(setting followup to public-testinfra)

On 04/04/2011 01:45 AM, Garrett Smith wrote:

I'd rather see the `format_value` function broken up. It makes
non-standard expectations of host objects (`val`) and that there is a
global `Node` object. Which standard requires that?

Well Web DOM Core does. I assume DOM Core 2 also does but I'm not sure where the IDL variant it uses is specified.

Instead of making decisions based on what is on the object's prototype
chain, It is safer to make a more direct inference.

However, taking a step back, I want to know why the function is so generalized.

I see that the function `format_value` is called by `assert_equals`
and by itself, recursively. It is expected to take all of number,
string, and Node because assert_equals pushes down the requirement to
be generalized. I would rather see this functionality broken up so
that assertions about Node objects are passed Nodes, and then the
formatting can be in format_node, or stringify_node, etc. And it can
get worse when you have more object types or subtypes, such as any of
the various DOM collections.

That doesn't obviously sound like a win. Why would we want to implement one function per type when there could be huge numbers of types, weak typing is idiomatic javascript, and the langauge doesn't make implementing type-specific functions easy?

Maybe I am not understanding your proposal correctly. Could you flesh it out a bit more?

I've attacked this `assert_*` multiplicity variance by using what is
called "constraints" in NUnit. Essentially, "encapsulate the parts
that vary. In javascript, a constraint can be written very easily as a
function. That will also allow for cleanup of the messiness of `-0`
and NaN's and their accompanying obsolete comments.

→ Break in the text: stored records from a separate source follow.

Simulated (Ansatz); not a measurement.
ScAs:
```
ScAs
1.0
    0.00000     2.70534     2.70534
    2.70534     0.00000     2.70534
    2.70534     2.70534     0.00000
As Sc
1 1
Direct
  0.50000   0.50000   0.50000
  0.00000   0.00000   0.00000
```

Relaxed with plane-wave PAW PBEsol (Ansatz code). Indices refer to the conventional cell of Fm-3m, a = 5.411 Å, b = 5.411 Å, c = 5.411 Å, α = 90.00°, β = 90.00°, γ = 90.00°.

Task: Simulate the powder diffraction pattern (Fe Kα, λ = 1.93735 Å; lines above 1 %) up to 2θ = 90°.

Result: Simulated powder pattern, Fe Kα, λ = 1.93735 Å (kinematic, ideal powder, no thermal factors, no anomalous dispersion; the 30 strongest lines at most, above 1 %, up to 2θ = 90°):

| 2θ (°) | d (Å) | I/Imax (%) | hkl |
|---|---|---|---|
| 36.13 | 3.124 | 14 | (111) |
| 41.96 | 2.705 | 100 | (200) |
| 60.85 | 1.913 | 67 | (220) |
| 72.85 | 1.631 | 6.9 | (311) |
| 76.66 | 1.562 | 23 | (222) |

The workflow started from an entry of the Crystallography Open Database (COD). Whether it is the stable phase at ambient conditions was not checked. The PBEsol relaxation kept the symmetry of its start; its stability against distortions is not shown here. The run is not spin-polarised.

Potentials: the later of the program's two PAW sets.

So as far as I can tell, NUnit syntax would give a syntax like

assert(4, equals(function() {return 2+2}))

Or, perhaps, more like

test(function() {assert(4, equals(2+2))}

So far I have not really understood why this is an improvement.

Comments on any of the above are welcome, especially regarding the
various "@@@ TBD: ..." tags that are sprinkled throughout the above
documents.

A couple of questions too ...

1. What is the level of uptake of testharness.js within the HTML WG

What is the HTML WG using a javascript test harness for?

Running in-browser automated tests.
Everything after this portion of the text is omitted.